At the Society of Editors conference, Lord Patten, chairman of the BBC Trust, was at pains to be friendly to the Press. For example, he stressed that local newspaper journalism simply could not be further removed from the alleged phone-hacking activities at the News of the World. Those of us who work in the regional already knew this, but it’s nice to hear it from someone else.
But there were other moments in his speech which left me confused about where the BBC stands locally. He suggested that the proposed cutbacks at the BBC wouldn’t hurt the quality of journalism, thanks to making better use of material gathered locally, nationally and internationally.
He went on that the BBC’s main concern shouldn’t be defending allegations of bias, but making sure that the voices of people across the UK were heard and reflected on the BBC.
That, he said, is why the BBC was committed to moving up to Salford.
Obviously, I write this an outsider looking in, but his sentiments appear to be a bundle of contradictions. You can move a whole chunk of the BBC up to Salford and there’s no guarantee at all that the content produced by the BBC will reflect the UK anymore than if it was all produced out of London.
That’s not to say the move to Salford is a bad thing – the economic boost to the North West is one benefit – but lets not make out it’s going to make the BBC more representative. It takes more than just being based in state-of-the-art offices in Salford to actually reflect other parts of the country.
Indeed, when Peter Salmon, Director of BBC North, was defending the decision to move Waterloo Road from Rochdale to Scotland, he said:
“At the heart of every story, in each of the seven series, Shed Productions, the scriptwriters and the actors themselves ensured that the characters involved were very real and utterly believable.”
Having just watched the last episode, in which the headteacher was seemingly killed by a spurned-lover-cum-colleague after she found out he was having it off with another teacher, whose husband, also a teacher, wasn’t best impressed and ran off to Ireland with his two kids, who are also pupils at the school – but not pupils who saw the headteacher almost kill a thuggish teenager, I think we can all agree that Waterloo Road’s characters are far from ‘very real’ – even in Rochdale.
Waterloo Road is what it is – far-fatched, light-hearted entertainment – not a reflection of the town it is filmed in. If it is supposed to be ‘very real’ then we have a problem.
If, as Lord Patten says, the BBC is determined to get more views from more parts of the country on air, it needs to do two things.

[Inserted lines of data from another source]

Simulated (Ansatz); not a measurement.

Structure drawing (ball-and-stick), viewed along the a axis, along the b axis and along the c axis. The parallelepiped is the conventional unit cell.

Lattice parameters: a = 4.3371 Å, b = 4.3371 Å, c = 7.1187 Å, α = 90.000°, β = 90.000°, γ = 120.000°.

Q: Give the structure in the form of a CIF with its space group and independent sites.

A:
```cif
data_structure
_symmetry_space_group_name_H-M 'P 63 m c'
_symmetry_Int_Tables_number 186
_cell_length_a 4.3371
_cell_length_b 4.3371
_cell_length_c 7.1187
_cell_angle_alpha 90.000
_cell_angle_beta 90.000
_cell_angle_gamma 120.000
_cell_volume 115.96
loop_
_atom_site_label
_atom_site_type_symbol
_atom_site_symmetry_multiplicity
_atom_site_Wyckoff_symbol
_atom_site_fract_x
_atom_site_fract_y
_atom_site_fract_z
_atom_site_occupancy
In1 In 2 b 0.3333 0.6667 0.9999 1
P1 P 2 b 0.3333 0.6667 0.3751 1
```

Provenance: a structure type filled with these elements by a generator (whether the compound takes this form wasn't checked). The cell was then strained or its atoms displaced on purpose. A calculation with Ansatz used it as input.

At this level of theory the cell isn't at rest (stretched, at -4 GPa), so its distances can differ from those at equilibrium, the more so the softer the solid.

The first is to think again about the cuts it is making to local BBC output. While Radio 4 – the elitist end of the BBC if ever there was such a thing – survives unscathed, BBC local radio is facing big cuts and reduction in output. Local BBC radio isn’t everyone’s cup of tea – in fact some shows most certainly fall into the ‘minority listening’ category. But if you’re going to get the voices from across the nation, then you need to be serving those people well. And whereas you could probably get Radio 4 and Five Live to share more, there’s nowhere else at the BBC to provide the sort of content that will be lost from local radio.
The same can, of course, be said for The Politics Show and Inside Out, the regional current affairs ‘magazine’ show. The former, I believe, is set to go altogether – and with it, the only real regional in depth look at politics on telly. Inside Out, I believe, will see its resources slashed. Inside Out is perhaps the only regional TV output which generally does break stories on a regular basis – BBC FOI stories regularly reference back to it, while BBC Breakfast regularly features stories from the regional programme.
You can have the entire BBC based in Salford, Lord Patten, but if you aren’t making the local programmes, then you aren’t reflecting the nation.
Of course, there could be a good reason why the BBC believes it can hack away at resources locally and still produce strong output – the regional press, which often feels like the unpaid, unrecognised research arm of the local BBC. Lord Patten conceded that the BBC often follows the agenda of the national press, but the same can also be said at a local level.
Which brings me to my second point. For a very long time, the BBC has relied on the local Press – and I would imagine hyperlocal sites now too – to hear those voices Lord Patten says are so essential for the organisation’s future. Lord Patten also said the BBC and press worked well together – claiming the BBC got a lot of stories from the Press, but gave some back too. That may be true at a national level, but there’s precious little giving back at a local level, if indeed any.
I would suggest a good way of giving back at a local level would be to start recognising where stories come from, both financially and in terms of giving credit where it is due. If it’s truly committed to giving local communities a voice on its stations, then it needs to recognise the part of the industry which actually makes that happen – and which I suspect it will rely on more in the future.